Weeks after legislators closed out the 2013 session without deciding the fate of Crosswinds Arts and Science School in Woodbury, work continues behind the scenes to keep the multi-district integration program alive in 2013-14.

The East Metro Integration District (EMID) recently asked the two entities that vied this year to take over the building if they'd be willing to manage the school's current operations during the upcoming school year.

The Perpich Center for Arts Education said it would work with EMID to keep the school going while the South Washington County School District declined — not a surprising development given the recent history of what has been an intermittent two-year debate over the future of the arts magnet school.

Debra Kelley, a spokeswoman for Perpich Center, reaffirmed the center's position that Crosswinds is a valuable state asset that should be preserved. Like the Perpich Center, she said, "Crosswinds excels in helping all students achieve — regardless of their ethnicity, social economic status or disability — by teaching in and through the arts."

South Washington County Superintendent Keith Jacobus maintains that the current program does not meet the district's needs, and without the option to repurpose the building, "there is no interest in assuming management or governance of the current program," district spokeswoman Barbara Brown said last week.

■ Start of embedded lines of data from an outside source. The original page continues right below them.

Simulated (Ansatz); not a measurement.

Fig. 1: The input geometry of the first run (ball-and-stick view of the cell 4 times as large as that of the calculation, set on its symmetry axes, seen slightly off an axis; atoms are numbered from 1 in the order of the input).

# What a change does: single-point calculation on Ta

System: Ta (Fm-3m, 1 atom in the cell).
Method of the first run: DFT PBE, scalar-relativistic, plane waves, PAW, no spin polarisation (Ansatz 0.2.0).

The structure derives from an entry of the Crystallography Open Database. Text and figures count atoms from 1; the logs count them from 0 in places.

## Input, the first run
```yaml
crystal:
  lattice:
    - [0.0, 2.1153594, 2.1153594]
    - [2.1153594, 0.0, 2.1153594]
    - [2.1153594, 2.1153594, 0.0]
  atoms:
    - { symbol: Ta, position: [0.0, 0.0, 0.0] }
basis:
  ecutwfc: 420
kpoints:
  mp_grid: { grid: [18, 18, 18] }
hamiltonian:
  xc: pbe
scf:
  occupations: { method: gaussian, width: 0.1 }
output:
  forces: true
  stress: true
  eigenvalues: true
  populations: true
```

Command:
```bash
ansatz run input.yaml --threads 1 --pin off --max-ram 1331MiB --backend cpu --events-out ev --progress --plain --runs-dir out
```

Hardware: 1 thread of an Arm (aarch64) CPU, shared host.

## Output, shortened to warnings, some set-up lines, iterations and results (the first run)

Crosswinds is one of two schools operated by EMID, a multi-district collaborative that promotes the integration of students in St. Paul and its suburbs. Crosswinds houses sixth to 10th grades, and the other facility, Harambee Community School in Maplewood, serves kindergartners to fifth-graders.

Last month, they were put at risk of being shuttered after the Legislature failed to pass an EMID proposal to turn over Crosswinds to the Perpich Center and Harambee to the Roseville School District.

Several House members blamed the Senate, which had a competing bill to transfer Crosswinds to South Washington County but held no hearings on either proposal.

The legislators spoke at a May 29 EMID board meeting during which board members gave preliminary backing to a Roseville plan to manage Harambee in 2013-14, a proposal that's been judged by the state Department of Education to be allowable under state statute.

Crosswinds, as it currently operates, received an impassioned defense during the May 29 meeting from state Rep. Jason Isaacson, DFL-Shoreview. He spoke of his own history as a high school dropout who later thrived when he attended an alternative school.

He also had a blunt message for advocates of a South Washington County takeover of the Crosswinds site, saying the idea that there was a building for sale or that it was "going to be given to another school district just isn't going to happen ... We have the backing of the [House] speaker on that."

Kelley said Perpich Center envisions Crosswinds as a "lab school" for lessons and models that could be used by teachers across the state to help close the achievement gap between white and minority students.

It was unclear early last week just how far the talks between EMID and Perpich Center had progressed.

But state Rep. JoAnn Ward, DFL-Woodbury, who represents the Crosswinds area, said on Tuesday that people still were working and she was hopeful Crosswinds would remain open and "proceed better than ever."

The EMID board's next meeting is set for Wednesday.